The ‘Green Crowd’ is going ‘Ga Ga’ over totally electric cars such as the Chevy Volt and the Ford Focus Electric, but an article from the authoritative Institute of Electrical and Electronic Engineers’ on line “The Institute” shows that there may be a long gap between what Greenies wish and what actually can happen.
• “Several electric vehicles on one residential street can contribute to a brownout or even a blackout by overloading the local distribution transformer.”
• “If you are on the road, you may find it difficult to recharge your vehicle because even though EV charging stations are being built, they are still few and far between.”
• “And there are significant environmental concerns about the disposal of used up EV batteries in landfills.”
Giving yourself, and your neighbors, a blackout
The article mentions that you can get a battery charger for an electric car that plugs into a regular 120 Volt household outlet – if it is protected by a 20 Ampere circuit breaker. But, this low energy system (as car chargers go) will take something like 10 to 21 hours to recharge the car. That’s not going to work too well in many cases.
This will also be essentially the only thing you can run on that circuit. Were you planning to do a little shop work in the garage with your electric power tools? Forget it.

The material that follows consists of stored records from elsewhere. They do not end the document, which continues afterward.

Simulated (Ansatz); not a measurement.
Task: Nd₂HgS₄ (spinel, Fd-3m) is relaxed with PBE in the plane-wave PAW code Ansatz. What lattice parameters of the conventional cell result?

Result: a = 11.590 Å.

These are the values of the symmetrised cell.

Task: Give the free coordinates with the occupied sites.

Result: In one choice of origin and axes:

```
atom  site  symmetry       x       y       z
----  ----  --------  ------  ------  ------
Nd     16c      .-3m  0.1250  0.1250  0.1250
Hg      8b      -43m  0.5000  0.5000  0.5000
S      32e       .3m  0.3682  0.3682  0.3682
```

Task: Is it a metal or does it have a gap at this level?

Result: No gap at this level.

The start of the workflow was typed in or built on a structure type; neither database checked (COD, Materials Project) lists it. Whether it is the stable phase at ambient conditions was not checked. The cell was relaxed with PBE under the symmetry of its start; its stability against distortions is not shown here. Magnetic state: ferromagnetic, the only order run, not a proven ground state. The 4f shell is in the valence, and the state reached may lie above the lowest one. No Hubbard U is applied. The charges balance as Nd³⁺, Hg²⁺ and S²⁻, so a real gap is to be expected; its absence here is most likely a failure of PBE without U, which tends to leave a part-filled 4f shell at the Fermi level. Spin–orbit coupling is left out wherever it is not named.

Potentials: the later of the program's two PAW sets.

You can upgrade (for over $2,000 installed) to a more powerful home charger that sucks 40 Amperes of current from a 240 Volt circuit. That serious chunk of power will turn the ticket for a full car charge overnight, but the article points out that it will also suck a disproportionate amount of power from a typical residential power pole transformer. If your neighbors load on some more electric cars at their locations, or just run their air conditioners and electric stoves, the whole neighborhood could be headed for a brownout or full blackout. That could REALLY extend recharging time!
Just put up a bigger power transformer you say.
OK, who pays for that? The guy who is grabbing all the electrons for his electric car, or all the other folks who didn’t cause the problem? This one carries a couple of thousand dollar price tag for the neighborhood to consider. That should spice up the next neighborhood gathering.
Oh, yeah, the article doesn’t say it, but electric cars won’t work out too well during a Hurricane Ike/Kentucky ice storm event, either. When the power lines go dead, so does your electric car’s recharger.
My kingdom for a horse (‘cause my car went dead)
Out on the road is a bad place to run out of electrons in a battery car. Public chargers are scarce. There is no such thing as carrying a gas can to help out in this situation. And, the average road service vehicle doesn’t have what it takes to recharge your battery, either. Plan on a nice expen$ive tow.
The ‘stuff’ in those very high energy car batteries can be unhealthy for a landfill. So, what do you do with the duds? Remanufacturing could help, but that might be costly. In the end, Greenies won’t be happy that you saved on gas emissions if you poisoned the water supply.
Anyway, the electric car craze seems more talk than action. Aside from dubious economics, if the trend really took off, sooner or later we’d start to have problems with the power generation and distribution system. That might become an issue a whole lot sooner if current efforts to shut down coal fired electrical plants take hold. Vastly increasing electrical demand while simultaneously cutting generating capacity could really extend the recharge times for total electric cars. After all, even a high capacity recharger becomes a non-charger when someone pulls the big switch.